Showing that $\lim_{(x,y,z)\to(0,e,-2/3)}\frac{\sqrt[3]{x^4}\left(1-\ln y\right)^\frac 53\left(z+\frac23\right)}{x^4+(y-e)^4+(3z+2)^4}$ does not exist

Question

Show that the following limit does not exist: Solve using the method described below.

$$\lim_{(x,y,z)\rightarrow (0,e,-2/3)} \frac{\sqrt[3]{x^4}\left(1-\ln(y)\right)^\frac 53 \left(z+\frac23\right)}{x^4+(y-e)^4+(3z+2)^4}$$

What I've done so far...

In order to get everything in terms of 1 variable, I am testing all possible straight lines through the point $(0,e,-2/3)$ by creating the parametric equations of $x$, $y$, and $z$ in terms of $t$. The equations I've used are as follows:

$$x=at$$ $$y = e+bt$$ $$z = \frac{-2}{3}+ct$$

where a, b, and c are constants that change and represent all possible lines passing through the given point. After substituting these new equations I am given:

$$\lim_{(t)\rightarrow (0)} \frac{\sqrt[3]{at}^4\left(1-\ln(e+bt)\right)^\frac53 \left(\frac{-2}{3}+ct+\frac23\right)}{(at)^4+(e+bt-e)^4+\left(3\left(\frac{-2}{3}+ct\right)+2\right)^4}$$

After some algebraic simplification, I am left with,

$$\lim_{(t)\rightarrow (0)} \frac{a^\frac43c(1-\ln(e+bt))^\frac53}{t^\frac53(a^4+b^4+3^4c^4)}$$

This is where I am stuck because I cannot find a way to simplify this final expression. L'Hopital's rule doesn't seem to work because you are continually left in indeterminate form and I can't think of a way to work around the natural log to a power. After plugging the above equation into Wolfram, it says that this limit is equivalent to

$$\frac{a^\frac43(-b^\frac53)c}{e^\frac53\left(a^4+b^4+3^4c^4\right)}$$

as t approaches 0. This answer makes sense, because approaching along different lines with different values of a, b, and c through the point give you different limits, proving that the original limit to the original equation does not exist.

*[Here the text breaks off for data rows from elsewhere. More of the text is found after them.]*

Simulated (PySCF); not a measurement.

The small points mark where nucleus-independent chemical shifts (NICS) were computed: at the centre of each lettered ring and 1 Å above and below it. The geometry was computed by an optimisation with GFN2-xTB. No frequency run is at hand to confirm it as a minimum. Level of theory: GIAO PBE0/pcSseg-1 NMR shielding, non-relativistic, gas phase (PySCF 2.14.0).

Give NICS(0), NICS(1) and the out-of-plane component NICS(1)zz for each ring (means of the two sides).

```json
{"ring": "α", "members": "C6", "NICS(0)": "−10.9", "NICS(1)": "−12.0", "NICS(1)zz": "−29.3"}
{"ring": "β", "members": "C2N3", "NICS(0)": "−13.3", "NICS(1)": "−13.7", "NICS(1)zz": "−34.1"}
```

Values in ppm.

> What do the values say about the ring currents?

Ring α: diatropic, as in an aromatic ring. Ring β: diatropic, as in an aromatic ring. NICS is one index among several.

If someone could explain how the final answer is developed from the limit, that would answer my question. Additionally, if any of my algebra or simplification was wrong along the way, please let me know. Finally, this is the method that we were instructed to use when proving that the limit does not exist.

Answer 1

Let $f(x,y,z):=\frac{\sqrt[3]{x^4}(1-ln(y))^\frac 53 (z+2/3)}{x^4+(y-e)^4+(3z+2)^4}.$

For $x>0$ we have

$f(x,e,- \frac{2}{3})=\frac{1}{x^{8/3}} \to \infty$ as $x \to 0^+.$

Answer 2

Use Taylor series around $t=0$ $$\log(e +b t)=1+\frac{b t}{e}-\frac{b^2 t^2}{2 e^2}+O\left(t^3\right)$$ $$1-\log(e +b t)=-\frac{b t}{e}+\frac{b^2 t^2}{2 e^2}+O\left(t^3\right)$$ $$(1-\log (e+b t))^{5/3}=\frac{(-b)^{5/3} t^{5/3}}{e^{5/3}}+\frac{5 (-b)^{8/3} t^{8/3}}{6 e^{8/3}}+O\left(t^{11/3}\right)$$

Answer 3

I'd first do the substitutions $x=X^3$, $y=(1+Y)e$ and $z=Z-2/3$, so the limit becomes $$ \lim_{(X,Y,Z)\to(0,0,0)}\frac{-X^4(\ln(1+Y))^{5/3}Z}{X^{12}+e^4Y^4+81Z^4} $$ Now, for $X=at$, $Y=b^3t^3$, $Z=ct^3$, we get $$ \frac{-a^4ct^7(\ln(1+b^3t^3))^{5/3}}{t^{12}(a^{12}+e^4b^{12}+81c^4)} $$ The logarithmic term is $$ (\ln(1+b^3t^3))^{5/3}=(b^3t^3+o(t^3))^{5/3}=b^5t^5+o(t^5) $$ so we finally get $$ \frac{-a^4b^5c+o(1)}{a^{12}+e^4b^{12}+81c^4} $$